My daily prayer since Sarah passed away last year is that God would not let me forget the life-changing sanctifying things I have learned. He has been faithful in answering that through countless ways. Sometimes it has been when the walls of grief surrounded me threatening to blot out every ray of hope so I had only Him to turn to. Other times it is in the innumerable small joys of everyday life that I instinctively want to turn and share with her. Each moment like those is a gift because of how each one points me to eternal truths.
John Piper writes in “This Momentary Marriage” that “Being married in the moment of death is both a bitter and sweet providence. Sweet because at the precipice of eternity the air is crystal-clear, and you see more plainly than ever the precious things that really matter about your imperfect lover. But being married at death is also bitter, because the suffering is doubled as one watches the other die …. The shadow of covenant-keeping between husband and wife gives way to the reality of covenant-keeping between Christ and His glorified Church. Nothing is lost. The music of every pleasure is transposed into an infinitely higher key.”

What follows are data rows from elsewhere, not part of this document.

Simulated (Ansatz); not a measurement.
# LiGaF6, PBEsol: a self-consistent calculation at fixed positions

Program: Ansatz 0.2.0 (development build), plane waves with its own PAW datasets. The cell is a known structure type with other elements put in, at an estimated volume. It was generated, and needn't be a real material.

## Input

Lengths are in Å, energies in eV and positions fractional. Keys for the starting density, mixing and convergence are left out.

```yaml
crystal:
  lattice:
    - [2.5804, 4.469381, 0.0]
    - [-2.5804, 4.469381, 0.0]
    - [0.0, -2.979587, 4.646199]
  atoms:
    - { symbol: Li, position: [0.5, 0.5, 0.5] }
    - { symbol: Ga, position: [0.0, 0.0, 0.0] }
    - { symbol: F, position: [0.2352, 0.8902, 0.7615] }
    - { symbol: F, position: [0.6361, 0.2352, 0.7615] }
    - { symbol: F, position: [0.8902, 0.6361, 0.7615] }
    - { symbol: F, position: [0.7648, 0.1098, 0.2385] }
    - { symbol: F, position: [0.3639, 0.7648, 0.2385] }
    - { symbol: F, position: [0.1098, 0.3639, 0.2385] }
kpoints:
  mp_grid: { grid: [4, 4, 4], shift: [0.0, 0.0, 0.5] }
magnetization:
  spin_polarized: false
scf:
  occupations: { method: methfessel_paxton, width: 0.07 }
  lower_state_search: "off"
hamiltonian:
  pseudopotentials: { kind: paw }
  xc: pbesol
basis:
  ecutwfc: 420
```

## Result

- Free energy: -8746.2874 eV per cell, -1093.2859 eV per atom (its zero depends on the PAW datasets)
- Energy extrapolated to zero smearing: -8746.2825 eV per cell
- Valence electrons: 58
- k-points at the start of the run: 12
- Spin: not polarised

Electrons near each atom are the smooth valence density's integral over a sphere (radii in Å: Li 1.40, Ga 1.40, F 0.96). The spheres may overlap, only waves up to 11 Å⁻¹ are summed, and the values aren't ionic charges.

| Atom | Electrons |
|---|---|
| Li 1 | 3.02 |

Pain and affliction are merciful gifts from God though because of how they help refine me (James 1:2-4), remind me of transcendent eternal truths (Romans 8:18), and restore my wandering focus (Psalm 119:71). Every time I feel the pang of longing for marriage, I can rejoice even through my sorrow of loss! That emotion is calling my attention to the truth that this world isn’t my home. It’s reminding my heart of the greater promise hidden in marriage of the relationship between Christ and the church! Each sigh of desire is but a shimmery foretaste and fleeting glimpse of what we will all experience in eternity as the glorious Bride of Christ. In that longing I have for what Sarah and I shared in marriage is a far greater truth about the longing for Christians as a bride of Christ. In that search for oneness and intimacy between a husband and wife that includes such close friendship yet also transcends it, I have had just a small foretaste of the relationship with Christ I will one day experience perfectly.